Friday, April 8, 2011

Does failing in transition = speaking out?

I came across an article today regarding a woman who claims to have transitioned Female-to-Male for a time in her life and then "changed back" after she met God. She is now testifying against a bill that is trying to be pushed through California congress that would simply allow for children to learn the truth of homosexuality and transexuality in school.

I almost wanted to vomit when I read about her testimony. Don't get me wrong, I don't judge her for her lifestyle. She claims to have felt like a boy for most of her life but then "changed back" and is the happiest she's ever been. Well that's really great for her....some people are just not meant to transition. She is most certainly not alone as there have been others who have tried to transition and failed or just found it wrong for them. What revolts me so much is that she feels the need to judge others and ignore the fact that others around her who do feel deeply transsexual are the happiest they've ever been in their successful transitioned lives.

I of course speak from experience. Yes I've had many trials and it was not easy to make such a change in my life but I am truly happy at who I've been able to become. But just because I was successful in my own transition, it does not mean that I should speak out against those who have felt it wasn't right for them.

I was raised in a very one-sided world and since I transitioned, I have come across so many different kinds of people, it's amazing. Some of them I can understand what they're going through and others I simply cannot. But one thing I continue to remind myself now is the phrase: "Everyone's different.".

What does that mean? It means none of us our the same. None of us feel the same about our bodies, our identities, our lives. Sure there may be similarities but it all comes down to the fact that we are all unique human beings. Because of that, we are always going to disagree or be unable to understand something about others around us.....because we are not in their body or their life.

Trying to see from someone else's shoes is sometimes impossible but acknowledging that we are all different tends to open our minds more to the possibility that their point of view could be just as valid.

3 comments:

Lucy Melford said...

I'm often struck by how deeply anf fiercely a person can hold cherished beliefs. And the beliefs of the convert, or the errant sinner welcomed back into the fold, can be among the most steadfast - or blind, depending on your point of view.

Perhaps it's fundamental in the human experience to embrace things that offer certainty and clarity, even if there are flaws found in them when reason is applied. People don't generally like the idea that nothing is impossible, that difference is normal, and that there are really no absolute rules. They like fixed values, and principles to cling to, like rocks in a foaming river.

I don't sneer at such people, but they worry me, and I'm sorry that they have to live such a limited life. And I do get annoyed when they try to impose their narrow views on me.
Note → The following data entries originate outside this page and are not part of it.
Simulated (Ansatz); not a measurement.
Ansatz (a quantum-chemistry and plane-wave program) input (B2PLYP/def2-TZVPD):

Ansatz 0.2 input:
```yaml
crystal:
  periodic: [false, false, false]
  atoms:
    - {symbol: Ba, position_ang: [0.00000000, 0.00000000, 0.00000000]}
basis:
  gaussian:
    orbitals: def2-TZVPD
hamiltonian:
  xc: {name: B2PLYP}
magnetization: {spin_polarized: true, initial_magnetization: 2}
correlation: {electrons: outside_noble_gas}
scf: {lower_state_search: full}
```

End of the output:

I wonder what God said to her? You'd have thought He could read her heart without any conversation being necessary, and wouldn't have minded what she was, so long as she lived a good and useful life. I rather fear that she listened to someone else.

Lucy

OffendingNerd said...

Link for article?

Kev said...

This is very sad. If I was ever to detransition I would never ever change my opinion about transition being the right thing for some people.
Even if I had found it wasn't right for me. But this story shows how hard it is to transition, and how much people need to be accepted. Some need it so much that they just swim with the big conservative stream.
So much easier to be accepted by just being a dull, bigot person. Just go to church and be against gay people, and you are accepted by much more people than if you would stand up and fight for being trans/gay.

So I undertsand in a way that she chose that way, but I think it's a shame, anyway. It's sad. I hope she can be happy as a woman, and she won't wake up some day being 80 and regretting it badly.

It remind my of this ex-gay movement. A sad thing.